Student research opportunities
Advanced Parallelization Techniques and Supporting Infrastructure for large-scale Climate Science Simulations
Project Code: CECS_629
This project is available at the following levels:
CS single semester, Honours, Summer Scholar, Masters, PhD
Keywords:
Parallel computing, climate change science, climate simulation
Supervisor:
Dr Peter StrazdinsOutline:
Climate and weather models currently consume vast amounts of supercomputer time, with the most dominant component being the atmosphere. In 2011 and beyond, the plans of BoM
to make longer-range forecasts by increasing model resolution, and the ACCESS project performing large-scale climate simulations, the amount of usage is set to explode.

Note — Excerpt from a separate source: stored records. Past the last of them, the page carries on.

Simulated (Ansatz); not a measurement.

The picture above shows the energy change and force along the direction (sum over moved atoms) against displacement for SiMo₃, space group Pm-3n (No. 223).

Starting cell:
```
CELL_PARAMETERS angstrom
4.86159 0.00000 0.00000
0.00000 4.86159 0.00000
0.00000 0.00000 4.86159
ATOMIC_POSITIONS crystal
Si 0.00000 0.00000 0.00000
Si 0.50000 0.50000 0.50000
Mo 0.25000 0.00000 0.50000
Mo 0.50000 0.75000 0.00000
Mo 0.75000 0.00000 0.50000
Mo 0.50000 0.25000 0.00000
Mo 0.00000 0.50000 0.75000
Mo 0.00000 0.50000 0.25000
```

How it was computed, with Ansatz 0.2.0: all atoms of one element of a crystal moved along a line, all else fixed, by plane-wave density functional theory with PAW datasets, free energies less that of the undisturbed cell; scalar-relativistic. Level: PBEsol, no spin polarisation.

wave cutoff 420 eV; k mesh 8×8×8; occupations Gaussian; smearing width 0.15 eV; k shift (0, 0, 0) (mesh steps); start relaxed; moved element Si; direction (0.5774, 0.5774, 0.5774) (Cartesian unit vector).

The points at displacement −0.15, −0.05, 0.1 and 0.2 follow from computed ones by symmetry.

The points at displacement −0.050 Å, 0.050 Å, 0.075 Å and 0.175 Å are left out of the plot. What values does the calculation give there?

However, these models are complex software systems, with large amounts of legacy code. The primary consideration is to correctly encode the science for meaningful simulations; the secondary is performance, particularly on large-scale parallel computers. As a result, generally only the simplest parallelization strategies are reflected in current software. This project will explore new techniques for the optimization and parallelization of current climate model codes, including the exploration of new programming paradigms.
A second (possibly alternate) theme to the project would be to develop supporting infrastructure in order to optimize such codes reliably. This is non-trivial due to the complexity and the long history of such large-scale numerical simulations.
At the Honours or Masters level, specific issues on the MetUM (UK Met Office Unified (atmosphere) Model) will be investigated. These could include code structure and performance analysis (with tuning) of:
* I/O process. The models needs to regularly dump large amounts of generated data during a simulation. This is the major bottleneck to scalability
* Improving the memory performance of the computationally dominant part of the model, the acoustic wave solver.
* Investigating the effect of mixed OpenMP/MPI parallelism. This offers a potential advantage over the MPI-only implementation, as it reduces the volume of communication of grid points.
Goals of this project
The goals of this project include (1) analyzing and developing an understanding of the performance and scaling behaviour of a selection of climate model codes, (2) exploring and evaluating new opportunities and techniques for parallelization. This includes the use of new programming paradigms; of particular interest will be performance issues on systems made up from manycore chips.
Requirements/Prerequisites
(PhD Level) An Honours degree in computer or computational science or equivalent. Some background in high performance computing and mathematical modelling is desirable.
Work on supporting infrastructure includes automated methods to reverse-engineer test harnesses (correctness and performance) for selected performance-critical subroutines.
Student Gain
Climate science is of increasing importance, and the with it the need to perform efficient and meaningful simulations, especially for medium to long term forecasts. This project represents an opportunity to join and make a significant contribution a national team working in climate change science, including CSIRO, Bureau of Meteorology and the ACCESS project.